[South Africa] Latest PMI data and a weaker rand to further reduce margins of metal and engineering companies
Manufacturers continue to face serious headwinds despite last month’s decision by the South African Reserve Bank to cut the repo rate by 25 basis points, which was an expansionary monetary policy move to reduce costs and stimulate demand, Steel and Engineering Industries Federation of Southern Africa (SEIFSA) Chief Economist Michael Ade has said.
Dr Ade was commenting on the latest seasonally adjusted Absa Purchasing Managers’ Index (PMI) which declined by 3.8 points to 42.9 in July 2017, with all five of the PMI sub-indices performing poorly. This is a second consecutive monthly decline from 46.7 in June, and also the weakest since the second half of 2009. The seasonally adjusted business activity sub-index performed the worst, declining to a low 39.3.
“The data point is largely driven by souring of sentiment, including low executive, business and consumer confidence. These feed into poor month-to-month changes in demand and factory activity. A further consequence of the generally low confidence is a depreciation of the rand against the dollar, despite a strong performance in July,” he said.
Dr Ade said the poor PMI data and the weakening of the rand against the dollar would increase input costs and add pressure on the bottom line of companies in the metals and engineering (M&E) sub-component.
“This does not augur well for business, especially given that the M&E sub-industry is at a crucial phase of wage negotiations. Businesses are in a very dynamic environment of increasing costs and diminishing returns, which heightens the level of uneasiness,” he said.
SEIFSA Economist Marique-Mari Kruger said the PMI reading, which came well below the 50 mark, signaled a contraction in the manufacturing sector. “This is disappointing when compared to the performance of our important trading partners in the Eurozone and the US, with the countries generally scoring PMI indices of above 50,” she said.

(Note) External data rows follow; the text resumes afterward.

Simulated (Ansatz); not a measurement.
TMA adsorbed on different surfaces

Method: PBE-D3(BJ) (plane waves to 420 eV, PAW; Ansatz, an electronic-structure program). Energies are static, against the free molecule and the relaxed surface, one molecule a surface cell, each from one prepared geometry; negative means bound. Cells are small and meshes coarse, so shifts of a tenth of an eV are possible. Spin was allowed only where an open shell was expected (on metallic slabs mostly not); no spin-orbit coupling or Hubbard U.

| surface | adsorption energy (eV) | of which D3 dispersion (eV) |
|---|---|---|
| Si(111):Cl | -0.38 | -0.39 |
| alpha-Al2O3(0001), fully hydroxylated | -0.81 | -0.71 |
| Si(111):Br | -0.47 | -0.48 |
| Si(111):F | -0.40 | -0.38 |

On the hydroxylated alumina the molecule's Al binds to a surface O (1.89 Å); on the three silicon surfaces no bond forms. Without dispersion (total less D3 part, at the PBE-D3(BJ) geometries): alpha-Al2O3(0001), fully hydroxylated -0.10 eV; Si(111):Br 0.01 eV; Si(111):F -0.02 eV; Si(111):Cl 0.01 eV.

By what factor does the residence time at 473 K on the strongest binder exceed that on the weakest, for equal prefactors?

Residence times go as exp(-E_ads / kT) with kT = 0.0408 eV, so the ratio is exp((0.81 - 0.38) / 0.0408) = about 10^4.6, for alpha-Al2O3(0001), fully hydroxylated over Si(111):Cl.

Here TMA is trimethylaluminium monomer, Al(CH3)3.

However, Ms Kruger said there was still hope because, while the PMI index dropped in July 2017, compared to June 2017, the movement was better than the downward 4.8 index points recorded from May 2017 to June 2017.
Dr Ade and Ms Kruger said next month’s data could improve, provided there was increased focus on the Government’s economic policy implementation, improved business and market sentiment, continued positive inflation outlook and a speedy resolution to the wage disputes in the metals and engineering industry.